Register Limit? Compilation to .cubin using local memory

Is there a limit on the number of registers per thread? I’ve made sure my code doesn’t use local registers. my ptx output has no .local variables, but the cubin is reporting local memory usage. It also seems that the compiler refuses to allow more than 60 registers. The variables being moved into local memory are not arrays either they are just normal int variables.

I’ve looked around and the manual says 128 and people on here have said around 300-400…

Anyway to ensure the compiler adheres the ptx code without ‘optimising’ variables into local memory?

The limit is 128. To remind the compiler of this fact, pass “-maxrregcount=128” to it

Maybe decuda can shed some light on this. There you can see what variables are in local memory in the cubin (e.g. they were put there by ptxas).

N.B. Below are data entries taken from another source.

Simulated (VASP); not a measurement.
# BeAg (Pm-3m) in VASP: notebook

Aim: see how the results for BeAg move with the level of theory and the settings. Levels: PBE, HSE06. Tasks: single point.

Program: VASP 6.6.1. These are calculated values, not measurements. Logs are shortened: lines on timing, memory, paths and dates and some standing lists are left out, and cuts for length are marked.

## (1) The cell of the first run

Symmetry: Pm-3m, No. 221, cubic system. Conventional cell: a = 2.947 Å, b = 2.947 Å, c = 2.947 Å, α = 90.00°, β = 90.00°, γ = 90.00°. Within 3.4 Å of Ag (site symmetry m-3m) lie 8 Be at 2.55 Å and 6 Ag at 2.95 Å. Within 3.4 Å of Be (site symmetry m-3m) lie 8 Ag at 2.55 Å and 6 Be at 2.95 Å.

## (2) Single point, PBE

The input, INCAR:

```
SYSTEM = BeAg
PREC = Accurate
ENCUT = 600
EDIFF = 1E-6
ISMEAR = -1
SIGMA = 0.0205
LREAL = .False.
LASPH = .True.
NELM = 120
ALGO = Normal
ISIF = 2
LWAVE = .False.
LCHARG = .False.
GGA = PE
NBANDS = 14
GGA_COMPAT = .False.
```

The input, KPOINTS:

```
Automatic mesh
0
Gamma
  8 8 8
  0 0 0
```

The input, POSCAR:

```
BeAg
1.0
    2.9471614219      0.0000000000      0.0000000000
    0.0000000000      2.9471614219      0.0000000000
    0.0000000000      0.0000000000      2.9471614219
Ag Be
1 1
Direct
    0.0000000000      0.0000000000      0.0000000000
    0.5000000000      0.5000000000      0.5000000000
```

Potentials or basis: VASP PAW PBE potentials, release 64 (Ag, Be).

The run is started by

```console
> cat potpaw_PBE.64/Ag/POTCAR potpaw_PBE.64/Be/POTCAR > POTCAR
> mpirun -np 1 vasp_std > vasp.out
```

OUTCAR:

It might be things like blockDim & gridDim. According to the nvcc documetation they are in local memory (it’s on one of the last pages)

blockDim and gridDim are in shared memory

Yep, I remembered wrongly, it is the index information that is in local memory according to the doc (although I would guess that blockIdx is also in shared memory, as it is the same for all threads in a block, and I would expect the threadIdx’s to be in registers, so I personally am guessing the documentation is wrong, but who knows)

I would really like to have some confirmation from an NVIDIA guy as to what is the reality. How it is in the doc, or how everybody has been thinking it is?

That doesn’t sound right. The 2nd smem/lmem number is usually as large as the 1st.